The man who is responsible for climate change, where feedback comes from, how engineers can dismay a boss, and more

Climate change – we name the guilty man

LAST WEEK in Durban, South Africa, negotiations on climate change produced an agreement to negotiate a treaty, binding or not, in 2015. Great. Bernard Wilson seeks an explanation of the problems in a 5 December report in London’s Daily Telegraph: “Chris Huhne has called for Britain to lead the world in cutting carbon emissions,” it says.

“The menus of online merchant Amazon offer us books, e-books, audiobooks and “audible audiobooks”. We share Mike Cook’s puzzlement: are the other kind meditation manuals?”

The minister, “who is responsible for climate change, will arrive at UN talks in Durban, South Africa, today to lead the charge for an international deal to stop global temperatures rising above 35.6 °F (2 °C).”

Firstly: “Is Huhne about to cause the next ice age?” Bernard asks. How can we begin to surmise the thought process that led to those numbers appearing? Fortunately, the was amended later in the day to describe a quite different deal “to stop global temperatures rising by more than 3.6 °F (2 °C)”.

Crucially: why weren’t we told before that “Huhne is responsible for climate change”? A binding treaty to outlaw him could be negotiated in, what, a year? Two?

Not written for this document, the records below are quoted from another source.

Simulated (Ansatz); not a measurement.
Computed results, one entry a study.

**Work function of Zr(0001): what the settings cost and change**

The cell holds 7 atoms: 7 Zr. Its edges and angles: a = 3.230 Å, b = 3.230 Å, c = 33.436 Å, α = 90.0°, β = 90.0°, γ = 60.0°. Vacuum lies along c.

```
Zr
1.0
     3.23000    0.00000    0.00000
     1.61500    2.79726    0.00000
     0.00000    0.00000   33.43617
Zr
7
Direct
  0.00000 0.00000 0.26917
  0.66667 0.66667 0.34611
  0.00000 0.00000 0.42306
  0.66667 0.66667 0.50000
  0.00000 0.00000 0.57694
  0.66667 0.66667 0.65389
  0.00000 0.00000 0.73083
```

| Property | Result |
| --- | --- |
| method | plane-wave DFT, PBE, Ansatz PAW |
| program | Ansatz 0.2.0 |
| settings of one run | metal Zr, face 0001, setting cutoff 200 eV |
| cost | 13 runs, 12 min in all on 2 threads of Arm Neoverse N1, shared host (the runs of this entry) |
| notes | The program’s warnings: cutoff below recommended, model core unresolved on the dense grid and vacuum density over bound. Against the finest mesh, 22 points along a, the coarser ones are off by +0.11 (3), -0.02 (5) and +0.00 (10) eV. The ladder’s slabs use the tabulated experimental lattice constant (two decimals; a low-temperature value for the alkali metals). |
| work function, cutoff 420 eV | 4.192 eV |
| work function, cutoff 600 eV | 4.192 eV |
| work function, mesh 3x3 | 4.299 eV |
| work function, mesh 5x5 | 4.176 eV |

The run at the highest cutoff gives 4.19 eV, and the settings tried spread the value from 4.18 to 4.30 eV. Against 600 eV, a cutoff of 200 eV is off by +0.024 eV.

Diehard members of the Conservative party – governing Britain in uneasy coalition with Huhne’s Liberal Democrat party – and the climate change sceptics that the Telegraph hosts might prefer to requisition him as alternative fuel even sooner.

By the waters of Babylon

REPAIRS to the water supply serving Eve Ousby’s house had the potential to cause the water to look cloudy for a few days. The water company felt the need to reassure her that this was caused by “small water particles”.

“This,” she writes, “left me feeling assuredly unassured.”

Gift stalking horse

RECEIVING gifts is fundamentally more fraught than giving them. Consider the plight of Aaron Watson, puzzled recipient of a “Forpost 1” – claimed to provide protection from “the adverse effects of… electromagnetic radiation of TV sets, PC monitors and other electronic devices”. Er, thanks for the thought.

Website depicts the Forpost 1 as a stick-on disk. The unique selling proposition, distinguishing this from other stick-ons (23 April), is protection against the “torsion (information) component” of the electromagnetic field.

Of 380 web pages turned up by searching “torsion component” and “electromagnetic fields”, many talk of “bioenergy” and “new energy technologies”. We see none from an actual scientist.

The mechanism is – as always with these thingies – mysterious. describes an “outer body, a salt solution, and a ring”. The ring “generates a first right torsion field” and may be a “topological resonator”. Its topology is interesting: it may be “cylindrical in cross-section”.

Aaron offers to send the device to the Feedback Kitchen Lab to find out what is inside it. We accept – as soon as he finds a way of explaining to his mother-in-law where the gift went.

Feedback feedback

SEVERAL readers remind us that the term feedback long pre-dates the musical phenomenon that we mentioned in discussing the name of this column (26 November). John Faulkner recounts the story that it was coined in 1927 by Harold Black, on the ferry from home in New Jersey to work at Bell Labs in New York City; but Brian Darvell points to the Oxford English Dictionary crediting Wireless Age for using “feed-back” in 1920.

We knew that; or some of it. But we’re fairly sure that, when Feedback saw the light of day on 4 April 1992, musical noise – perhaps post-punk rather than rock ‘n’ roll – was on people’s minds.

Further feedback feedback

FEEDBACK has diversified from the worlds of control systems and gigs. John Faulkner recalls “a senior manager urging staff to provide feedback for his latest project, ‘but it must be positive’.” Then he paused: “That’s what you electronics fellows say, isn’t it?”

John could not help but explain that “negative feedback produced growth and stability and positive feedback produced burnout”.

He “was not asked for any further analogies, ever again”.

And William Baines informs us of the new “neutral feedback”, in which “the output of a process feeds back into the input and nothing happens at all”.

He attributes it to “politics and journalism” but our literature search finds a welter of discussion of online auctions. Can you help?

Thank you very much

FINALLY, it remains only to thank the thousands of you who have written to us over the past year, or posted your comments online. We apologise to those who received only our lovingly handcrafted automatic response: it is as impossible for us to correspond humanly with everyone as it is to publish all your stories – but we do read them with pleasure and most of what we publish comes from your skill at spotting the absurd. We wish all our readers an enjoyable holiday break and a happy new year.